Sorolla, born 1863 in Valencia, Spain and orphaned only two years later, is one of the most prolific landscape and portrait painters of all time.
The basis of Sorolla’s masterful technique came from his drawing skills learnt in his childhood by tirelessly copying books. He was winning major prizes at the age of 15 for his paintings and by the turn of the Century he went on to be one of, what many consider, the western worlds greatest artists. His approach to both drawing and painting was speed. He once said, “I could not paint at all if I had to paint slowly. Every effect is so transient, it must be rapidly painted.”
Sorolla would produce hundreds of paintings each year. In 1909 the Hispanic Society of America hosted a show of his work whereby 356 paintings were hung and 195 of them were sold. It saw an astonishing 160,000 visitors in the first month.
Renowned for his expressive brush marks he was able to create a thick and textural richness to his paintings which compels and draws us in. He had such a unique way of controlling light which was shown through his beautiful colour choices both for his indoor and outdoor palette.

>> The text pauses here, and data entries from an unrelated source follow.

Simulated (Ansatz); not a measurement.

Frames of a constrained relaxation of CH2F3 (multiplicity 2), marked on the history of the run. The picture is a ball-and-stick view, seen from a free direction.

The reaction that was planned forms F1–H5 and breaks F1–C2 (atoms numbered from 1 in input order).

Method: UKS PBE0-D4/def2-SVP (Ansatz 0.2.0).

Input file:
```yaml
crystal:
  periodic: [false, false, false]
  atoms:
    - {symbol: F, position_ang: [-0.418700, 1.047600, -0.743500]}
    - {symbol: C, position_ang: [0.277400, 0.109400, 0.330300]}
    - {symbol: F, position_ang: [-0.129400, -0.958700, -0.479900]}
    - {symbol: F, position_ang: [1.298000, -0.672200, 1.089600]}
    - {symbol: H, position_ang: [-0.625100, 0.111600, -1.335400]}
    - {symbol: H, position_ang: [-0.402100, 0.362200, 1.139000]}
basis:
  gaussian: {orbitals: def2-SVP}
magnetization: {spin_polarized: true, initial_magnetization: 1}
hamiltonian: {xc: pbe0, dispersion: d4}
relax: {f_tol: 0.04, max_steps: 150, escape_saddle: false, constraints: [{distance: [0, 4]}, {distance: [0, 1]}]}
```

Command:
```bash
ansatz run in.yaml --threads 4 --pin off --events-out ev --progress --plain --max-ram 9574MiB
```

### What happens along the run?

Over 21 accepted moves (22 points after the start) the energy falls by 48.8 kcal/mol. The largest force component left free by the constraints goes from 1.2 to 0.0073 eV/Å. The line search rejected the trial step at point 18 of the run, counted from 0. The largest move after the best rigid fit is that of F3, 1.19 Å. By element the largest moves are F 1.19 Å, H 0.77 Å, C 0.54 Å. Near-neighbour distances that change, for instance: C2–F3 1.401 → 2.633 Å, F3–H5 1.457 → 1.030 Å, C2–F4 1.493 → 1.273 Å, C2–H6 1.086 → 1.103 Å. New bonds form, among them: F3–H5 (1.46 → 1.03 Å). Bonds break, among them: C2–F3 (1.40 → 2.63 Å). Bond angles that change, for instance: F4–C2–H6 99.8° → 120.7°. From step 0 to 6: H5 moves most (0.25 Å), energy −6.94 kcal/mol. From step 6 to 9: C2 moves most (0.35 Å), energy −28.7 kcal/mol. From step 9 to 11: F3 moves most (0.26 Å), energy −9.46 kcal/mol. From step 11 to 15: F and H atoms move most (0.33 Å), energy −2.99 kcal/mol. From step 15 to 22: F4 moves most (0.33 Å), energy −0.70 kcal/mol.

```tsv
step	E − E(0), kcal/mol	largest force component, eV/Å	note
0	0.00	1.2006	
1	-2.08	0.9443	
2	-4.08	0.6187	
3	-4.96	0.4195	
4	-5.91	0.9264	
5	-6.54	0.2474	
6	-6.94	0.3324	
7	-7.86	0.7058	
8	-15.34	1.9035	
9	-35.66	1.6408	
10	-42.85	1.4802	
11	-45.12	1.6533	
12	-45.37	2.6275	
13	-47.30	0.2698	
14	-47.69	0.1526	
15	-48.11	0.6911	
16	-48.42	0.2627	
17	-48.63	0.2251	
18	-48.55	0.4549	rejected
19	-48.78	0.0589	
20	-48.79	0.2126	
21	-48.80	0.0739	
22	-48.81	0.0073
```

One can only presume Sorolla would have used European bristle, which though his brush choice cannot be certain, I would support a friend of mine Tom on his assertion, after much research, due to his thick strokes which could be controlled, and pushed around more easily with the use of a filbert. Sorolla’s legacy has continued to live on through his collection known as the Museo Sorolla, the artists former house in Madrid. I would love to visit there someday.